It’s been 70 great years for the Cotuit Kettleers
A recent aerial shot of Elizabeth Lowell Park in Cotuit. Cotuit Bay can be seen in the background. Photo by Paul Rifkin
“It was very difficult for the league and the organization to lose somebody who had done the things Arnold had done,” Logan says. “This was our 70th season in 2016—and Arnold was a part of 66 of them. In my opinion he was one of the finest gentlemen I’ve ever met in my life.”
The Cotuit squad was formed in 1946, but baseball on Cape Cod dates back to at least the late 19th century. Paul Galop, the Cape League’s commissioner, says there are records of a game played at the Barnstable County Fair between two town teams, circa 1885. During the early years of the 20th century, a number of towns fielded their own baseball teams, but play fizzled out during World War II. After the war, with young men returned to the Cape, the league was reinvigorated in 1946 and that’s when a Cotuit team was founded. The next year, the Kettleers played their first official season.
Stewart Goodwin has been a fan since the very beginning, attending his first Cotuit game in 1946. He was 7. At that time, the roster consisted of local players from Cotuit and Mashpee, and though located in the same spot as it is today, the Cotuit ball field lacked modern frills, like fences.

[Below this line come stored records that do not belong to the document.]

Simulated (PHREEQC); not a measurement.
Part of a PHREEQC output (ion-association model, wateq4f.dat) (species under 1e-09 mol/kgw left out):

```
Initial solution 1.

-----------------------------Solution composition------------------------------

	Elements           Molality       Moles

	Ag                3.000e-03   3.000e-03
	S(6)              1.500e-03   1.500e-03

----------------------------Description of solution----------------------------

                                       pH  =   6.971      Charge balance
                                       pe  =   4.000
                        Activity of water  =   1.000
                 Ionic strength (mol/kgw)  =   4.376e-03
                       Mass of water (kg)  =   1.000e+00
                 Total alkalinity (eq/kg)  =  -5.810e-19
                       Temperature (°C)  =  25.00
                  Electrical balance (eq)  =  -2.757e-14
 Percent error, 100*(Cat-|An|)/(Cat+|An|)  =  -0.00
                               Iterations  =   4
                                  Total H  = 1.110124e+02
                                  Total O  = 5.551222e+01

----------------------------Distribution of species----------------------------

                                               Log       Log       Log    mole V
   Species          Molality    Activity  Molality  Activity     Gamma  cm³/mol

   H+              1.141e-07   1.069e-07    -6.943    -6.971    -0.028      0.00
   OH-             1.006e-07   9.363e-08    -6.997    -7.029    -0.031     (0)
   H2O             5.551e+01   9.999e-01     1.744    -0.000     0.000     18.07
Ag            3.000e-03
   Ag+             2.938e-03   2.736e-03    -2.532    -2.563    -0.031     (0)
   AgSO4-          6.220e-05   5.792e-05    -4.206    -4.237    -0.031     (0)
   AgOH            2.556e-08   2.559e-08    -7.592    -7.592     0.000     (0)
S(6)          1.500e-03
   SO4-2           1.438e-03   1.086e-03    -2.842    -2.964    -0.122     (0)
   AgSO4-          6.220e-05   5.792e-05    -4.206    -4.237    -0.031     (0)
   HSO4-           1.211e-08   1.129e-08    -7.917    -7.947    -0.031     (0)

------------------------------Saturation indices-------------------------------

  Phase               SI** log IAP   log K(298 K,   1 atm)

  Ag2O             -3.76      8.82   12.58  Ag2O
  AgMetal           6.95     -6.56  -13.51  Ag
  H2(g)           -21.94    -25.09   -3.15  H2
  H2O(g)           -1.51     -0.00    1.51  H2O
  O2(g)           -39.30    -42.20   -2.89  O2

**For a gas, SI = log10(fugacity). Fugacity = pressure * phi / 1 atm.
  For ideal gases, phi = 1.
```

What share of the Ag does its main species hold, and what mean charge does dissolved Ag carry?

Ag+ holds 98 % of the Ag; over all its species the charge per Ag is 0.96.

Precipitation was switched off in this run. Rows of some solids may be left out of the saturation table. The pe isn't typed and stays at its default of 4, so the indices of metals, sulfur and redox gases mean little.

In that era, Goodwin says the best of the town teams was the Sagamore Clouters, and he recalls watching a game in Bourne where slugger Jim Perkins hit a ball into the canal on one bounce. During a game at Falmouth’s field in Falmouth Heights, Perkins blasted a ball into Vineyard Sound. “He couldn’t run very well,” Goodwin says of Perkins, “but he was a formidable power hitter.”
Goodwin says cheering on, and volunteering for the Kettleers over the years has been a wonderful experience for both him and his family. “I always thought of it as the way baseball should be, on grass, in the daylight. It’s a family sport. It’s just a great environment. The field is just one of the most beautiful little fields that you’d ever want to see.”